The inherent costs to provide services is similar, but Comcast can amortize costs over a larger customer base. If Comcast is at all competent (a huge if!) then they should have overall lower costs, even taking (probably reduced) profits into account.

Customer service needs to be provided, a mailing center to send out hardware, a billing system, technicians and installers need to be trained and dispatched, payroll for all said employees, and all the other costs of running a business that should, in theory, scale to Comcast's advantage.

And of course Comcast can offer quicker upgrades in service. By bringing resources to bear, they should be able to iterate on technology faster than a municipal provider can.

Comcast also has the advantages of bundling services, another way to recoup costs and compete vs the municipal provided service.

A well ran national company with should be able to put up one heck of a good free market fight going up against a municipality. The real question becomes, is Comcast able to put up that fight?

1 comments

Municipal services usually don’t have to turn a profit, since they can make up the shortfall with tax revenue. You’re missing that crucial point. You can’t effectively compete against someone who can operate at a loss in perpetuity.

I don’t know what the specifics are in this case, but if they allow the municipal service to be funded by tax revenue, then it’s incredibly unfair.

> Municipal services usually don’t have to turn a profit, since they can make up the shortfall with tax revenue. You’re missing that crucial point. You can’t effectively compete against someone who can operate at a loss in perpetuity.

This is more of a problem of how things look like they are funded.

Customers still pay the same price, but instead of $60 for Internet service, it may be $50 for Internet and $10 somewhere else. Or of course the city can tax the heck out of one subgroup of people and redistribute the funds.

I'd actually be OK-ish with a law saying that municipal broadband has to be self funded after initial rollout, I imagine that would maintain sufficient competition.

>Customers still pay the same price, but instead of $60 for Internet service, it may be $50 for Internet and $10 somewhere else. Or of course the city can tax the heck out of one subgroup of people and redistribute the funds.

No, in your scenario, customers pay $50, and EVERYONE pays $10, including those who use a private competitor.

The customers of a private competitor that also gets $60 of revenue per customer, would actually be paying $70. $60 for their own service, and $10 to subsidize the municipal service.

And even if you have some magic source of tax revenue that is not the citizens (or heavily tax some subgroup as you suggest), the municipal service is still charging $10 less to get the same revenue as the private service.
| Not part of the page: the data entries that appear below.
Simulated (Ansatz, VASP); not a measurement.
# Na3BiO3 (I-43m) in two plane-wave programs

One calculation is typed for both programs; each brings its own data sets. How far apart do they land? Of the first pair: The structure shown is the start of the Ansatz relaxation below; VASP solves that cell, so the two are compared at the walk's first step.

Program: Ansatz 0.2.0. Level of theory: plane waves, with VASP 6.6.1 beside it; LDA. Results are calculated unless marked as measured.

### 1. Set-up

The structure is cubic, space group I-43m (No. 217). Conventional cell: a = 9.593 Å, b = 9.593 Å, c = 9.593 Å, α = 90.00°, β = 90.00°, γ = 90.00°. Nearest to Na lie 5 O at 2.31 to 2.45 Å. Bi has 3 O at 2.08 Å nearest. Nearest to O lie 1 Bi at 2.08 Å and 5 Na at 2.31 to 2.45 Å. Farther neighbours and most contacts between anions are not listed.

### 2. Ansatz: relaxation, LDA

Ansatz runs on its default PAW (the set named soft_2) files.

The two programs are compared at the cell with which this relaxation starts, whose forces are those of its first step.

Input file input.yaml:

> No, in your scenario, customers pay $50, and EVERYONE pays $10, including those who use a private competitor.

That is why I proposed the municipal broadband system be self funding, preventing any market distortion.

I admit I wasn't clear about it, and you are correct that in a scenario of anything other than 100% of the population switching over to the municipal provider, a subsidy effect does occur.

Yeah, I'm curious what the actual price per customer will be. Comcast may still offer lower prices.